While it would no longer have been a bar, I wonder if it had been physical keys with LCD displays that could be customized if it would have been more successful. For me as a touch typist, the bar was never appealing.


Consumer non-touch-typist feature on machine designed for Pro touch typists used to hitting real buttons. Total mismatch.


> Hardware-wise, I think it needed some sort of haptics.

I'm not sure if you mean haptic feedback, haptic pressure sensing, or both. IMO the former would be helpful but the latter (Force Touch for the Touch Bar) would have absolutely transformed the Touch Bar from a hated element which I kept triggering accidentally into an incredibly useful and flexible tool. I personally already can't use any of the keys on that row without looking (aside from the Escape key and the Touch ID key) and I'm sure I'm far from the only one, but turns out I all-too-often lightly brush against them.

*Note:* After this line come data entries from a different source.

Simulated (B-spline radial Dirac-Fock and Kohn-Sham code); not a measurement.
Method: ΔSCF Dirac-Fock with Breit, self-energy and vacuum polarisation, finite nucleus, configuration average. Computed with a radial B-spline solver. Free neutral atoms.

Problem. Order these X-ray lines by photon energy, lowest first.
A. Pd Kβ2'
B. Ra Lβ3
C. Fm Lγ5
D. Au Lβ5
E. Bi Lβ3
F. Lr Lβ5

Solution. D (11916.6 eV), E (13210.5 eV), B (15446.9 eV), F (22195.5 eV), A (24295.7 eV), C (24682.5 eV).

For me at least, there is nothing they could have done to it that would have made it useful other than making them real buttons with screens. Anything touch sensitive at all would be a deal breaker.


". . . painted a target on it"

Being a mediocre idea poorly executed painted a target on it.


I was in disbelief that the Touch Bar didn't have haptic feedback and any sort of analogue touch. And the trackpad was right there on the other side of the device to rub it in every single time I accidentally brushed against the touchbar and "pressed a button" I didn't want to press. I liked the TouchBar at first, but after two instances where I accidentally sent an email I was still writing in Postbox, I gave up on it and mostly disabled it.


Lacking an escape key made the Touch Bar completely unworkable for many, myself included.

Aside from that, the Touch Bar is counter to touch typing. I do not want to look at my fingers or keys when using a keyboard. This was engrained into me in school, where they'd put a box over your hands to prevent you from seeing the keys and your fingers while typing, and accuracy and speed under those conditions were the measure of which you were graded.

We should commend Apple for giving up on a failed experiment.


@Andrew Both. To find the keys and feel when they’re pressed, but also to prevent accidental activations.


I always thought maybe the Touch Bar should be at a slight angle for readability. Maybe something fancy that would lie flat when the laptop was closed and tilt when open. Might be tricky to do that and also offer enough resistance to finger pressure.

That said I’ve used a Touch Bar Mac approximately 0 minutes.


Marcos Kirsch

Replacing ESC was the worst part.

I believe that the fact that it was available only for a small subset of users was also a big problem. How much effort would developers spend on something niche? It had to be an _additional_ way of accomplishing something since most people didn’t have one.

It was only for MacBook Pro users who aren’t connected to a real keyboard on their desks.


Touch Bar was a great piece of tech, and even though I agree that they just dropped the ball and did not develop it, the main issue is that they used it to replace the function keys row. They should have just added it on top.

Buttons with screens are a bad idea, because it limits the shapes and sizes, and not all things are buttons, so the screen as a single piece is better. Haptics would help, but also, that is not critical, as we use touch screens all the time and most of the interactions have no haptics. Again, the main reason people did not like it is because their function keys, which for all intents and purposes are hardware control keys, were taken away, and they were forced to invent substitute functionality with a wrong “device”, i.e. embedded narrow touch screen.

So, here’s what should have been done:

1. Regular function keys left in place, just at half height
2. Add the Touch Bar above it, with a small gap in-between, probably 4 mm, to avoid incidental touches.


I just rewatched the [Touchbar Intro from 2016](https://youtu.be/EA8vDBY6bCs?si=K_61whQeR1S4VxKc&t=2158). In retrospect, it seems like really weak motivation for a new, considerably more expensive, hardware addition. The main pitch seems to be that no one really uses those F keys and wouldn't it be great if the most common controls were contextually available at your fingertips. It ignores the fact that apps already make the most frequent controls accessible through toolbars and keyboard shortcuts. In many of the demos, the touch bar is literally showing the same controls that are already on the screen.

For me, losing escape, volume, and screen brightness controls was starting out in the red and there was little they could put there that could make up for that. Also, I frequently use my MacBook in clamshell mode or use a desktop Mac, so it is harder to invest in new input modes that aren't there half the time (I use a Magic Trackpad on my desktop precisely so I can have the same input affordances all the time).


@Nick M That was the big issue I had. Anything in the Touch Bar should already exist in your app's Toolbar. The loss of physical Esc made it a non-starter. I went out of my way to not buy Touch Bar Macs (nor butterfly keyboard Macs).

The APIs introduced by AppKit seemed decent, but I never used them. I wish they'd just improved NSToolbar and NSControls, instead.